Puff pastry and chicken tikka happen to be a couple of my favorite things, so of course I mashed them into one ultimate snack. Chicken patties are well loved and widely available across Pakistan and in the homes of the people you visit for chai, but they’re also readily available in my home, because I ALWAYS have a batch of these in my freezer, no exaggeration intended. I not only make these in bulk for ramadan, but all year round, because they bring me a little closer to my home town, Lahore. Fun fact: one year my husband visited Lahore without me and the kids(how horrible of him) and I made him bring me chicken patties from my favorite bakery in his carry on. It’s safe to say I have an obsession, and you’ll be obsessed with these too. Just make them and see.
Here’s what you’ll need for a big batch.
1 pound boneless chicken cubes
1 bay leaf
1/4 tsp salt
Spices from Tikka Recipe or 2 Tblspn Tikka Masala
1/4 cup cream (heavy cream/table cream)
2 boxes Puff Pastry
1 egg, beaten for egg wash
Preheat your oven to 410 F
Start off by cooking your chicken. In a medium pot add the chicken, bay leaf, peppercorns and salt with 1/2-3/4 cups water. Bring to a boil then simmer, half covered, until he chicken is cooked through. Then remove the lid and turn the heat up a bit, so the remaining water can evaporate. Remover the bay leaf and peppercorns. Add the spices and the cream, then mix together, breaking down try hick den pieces with a wooden spoon while it’s cooking. The chicken will be so tender from cooking in the water that it’ll break down fairly easily. Then once mixture resembles shredded chicken turn off the heat and let it cool for ten minutes. You want almost all of the liquid to have dried up, but please don’t overcook and dry out your chicken completely.

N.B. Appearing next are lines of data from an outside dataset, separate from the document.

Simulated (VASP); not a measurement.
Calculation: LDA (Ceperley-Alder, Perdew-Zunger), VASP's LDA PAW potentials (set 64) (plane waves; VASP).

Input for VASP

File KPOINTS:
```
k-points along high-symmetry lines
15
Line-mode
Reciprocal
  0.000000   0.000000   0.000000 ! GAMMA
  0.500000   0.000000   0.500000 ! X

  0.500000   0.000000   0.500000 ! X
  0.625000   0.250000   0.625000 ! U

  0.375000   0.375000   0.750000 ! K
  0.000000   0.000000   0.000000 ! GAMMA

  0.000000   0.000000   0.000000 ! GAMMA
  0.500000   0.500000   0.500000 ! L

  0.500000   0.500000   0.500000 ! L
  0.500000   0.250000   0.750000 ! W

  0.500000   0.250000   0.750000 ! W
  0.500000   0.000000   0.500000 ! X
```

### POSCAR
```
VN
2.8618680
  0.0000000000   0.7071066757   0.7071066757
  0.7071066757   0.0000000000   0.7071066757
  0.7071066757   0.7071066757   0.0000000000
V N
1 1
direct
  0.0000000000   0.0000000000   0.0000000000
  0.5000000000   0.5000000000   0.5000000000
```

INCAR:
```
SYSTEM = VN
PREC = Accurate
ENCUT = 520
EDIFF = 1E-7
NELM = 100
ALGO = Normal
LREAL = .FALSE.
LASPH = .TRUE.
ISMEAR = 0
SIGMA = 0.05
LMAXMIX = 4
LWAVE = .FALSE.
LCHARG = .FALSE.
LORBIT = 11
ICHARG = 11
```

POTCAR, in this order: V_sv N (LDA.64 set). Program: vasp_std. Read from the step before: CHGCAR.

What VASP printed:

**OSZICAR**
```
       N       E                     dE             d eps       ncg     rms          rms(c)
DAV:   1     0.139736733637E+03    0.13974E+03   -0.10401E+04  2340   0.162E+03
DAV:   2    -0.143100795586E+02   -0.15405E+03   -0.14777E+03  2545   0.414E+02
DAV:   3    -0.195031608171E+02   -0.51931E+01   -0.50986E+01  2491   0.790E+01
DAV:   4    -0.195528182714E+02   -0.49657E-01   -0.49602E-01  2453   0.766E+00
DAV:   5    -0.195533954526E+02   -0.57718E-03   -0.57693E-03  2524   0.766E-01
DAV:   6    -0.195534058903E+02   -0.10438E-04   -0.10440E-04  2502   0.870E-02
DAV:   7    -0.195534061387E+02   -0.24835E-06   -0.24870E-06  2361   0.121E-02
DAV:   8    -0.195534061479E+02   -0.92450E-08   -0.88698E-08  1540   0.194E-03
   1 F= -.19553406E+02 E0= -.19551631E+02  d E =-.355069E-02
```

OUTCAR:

The puff pastry I use is in square sheets. I rolled it out just a smidge thinner, then cut it into 8 rectangles, then cut each rectangle diagonally to create a triangle. Place about 1 tsp of chicken filling at the bottom and roll up like a croissant. Place on your lined baking sheet, brush with egg wash, then bake for about 10-13 minutes, or until they puff up and turn golden brown.
You can make these in bulk and freeze them. I would suggest freezing them before you add the egg wash. A fresh egg wash does wonders for the look!